Quantum entanglement between electronic and vibrational degrees of freedom in molecules

TL;DR

This paper investigates the quantum entanglement between electronic and vibrational states in molecules with double well potentials, revealing two types of entanglement influenced by degeneracy and asymmetry, across six molecular systems.

Contribution

It introduces a unified formalism to analyze electron-vibration entanglement in diverse molecules with double well potentials, distinguishing between fragile and persistent entanglement types.

Findings

Significant entanglement occurs in bimodal vibrational states.

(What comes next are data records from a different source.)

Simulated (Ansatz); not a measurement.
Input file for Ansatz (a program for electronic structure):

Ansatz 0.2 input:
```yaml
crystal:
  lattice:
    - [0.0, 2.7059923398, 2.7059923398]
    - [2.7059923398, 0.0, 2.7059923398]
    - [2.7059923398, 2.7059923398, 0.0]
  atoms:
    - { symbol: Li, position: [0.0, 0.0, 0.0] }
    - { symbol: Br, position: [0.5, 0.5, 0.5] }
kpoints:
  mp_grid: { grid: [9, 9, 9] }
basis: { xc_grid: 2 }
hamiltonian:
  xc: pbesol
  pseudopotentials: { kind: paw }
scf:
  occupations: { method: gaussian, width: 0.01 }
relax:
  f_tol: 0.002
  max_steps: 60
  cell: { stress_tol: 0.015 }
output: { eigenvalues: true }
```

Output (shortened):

Two types of entanglement are identified: degeneracy-induced and interaction-based.

Entanglement varies with molecular asymmetry and state interactions.

Abstract

We consider the quantum entanglement of the electronic and vibrational degrees of freedom in molecules with a tendency towards double welled potentials using model coupled harmonic diabatic potential-energy surfaces. The von Neumann entropy of the reduced density matrix is used to quantify the electron-vibration entanglement for the lowest two vibronic wavefunctions in such a bipartite system. Significant entanglement is found only in the region in which the ground vibronic state contains a density profile that is bimodal (i.e., contains two separate local minima). However, in this region two distinct types of entanglement are found: (1) entanglement that arises purely from the degeneracy of energy levels in the two potential wells and which is destroyed by slight asymmetry, and (2) entanglement that involves strongly interacting states in each well that is relatively insensitive to asymmetry. These two distinct regions are termed fragile degeneracy-induced entanglement and persistent entanglement, respectively. Six classic molecular systems describable by two diabatic states are considered: ammonia, benzene, semibullvalene, pyridine excited triplet states, the Creutz-Taube ion, and the radical cation of the "special pair" of chlorophylls involved in photosynthesis. These chemically diverse systems are all treated using the same general formalism and the nature of the entanglement that they embody is elucidated.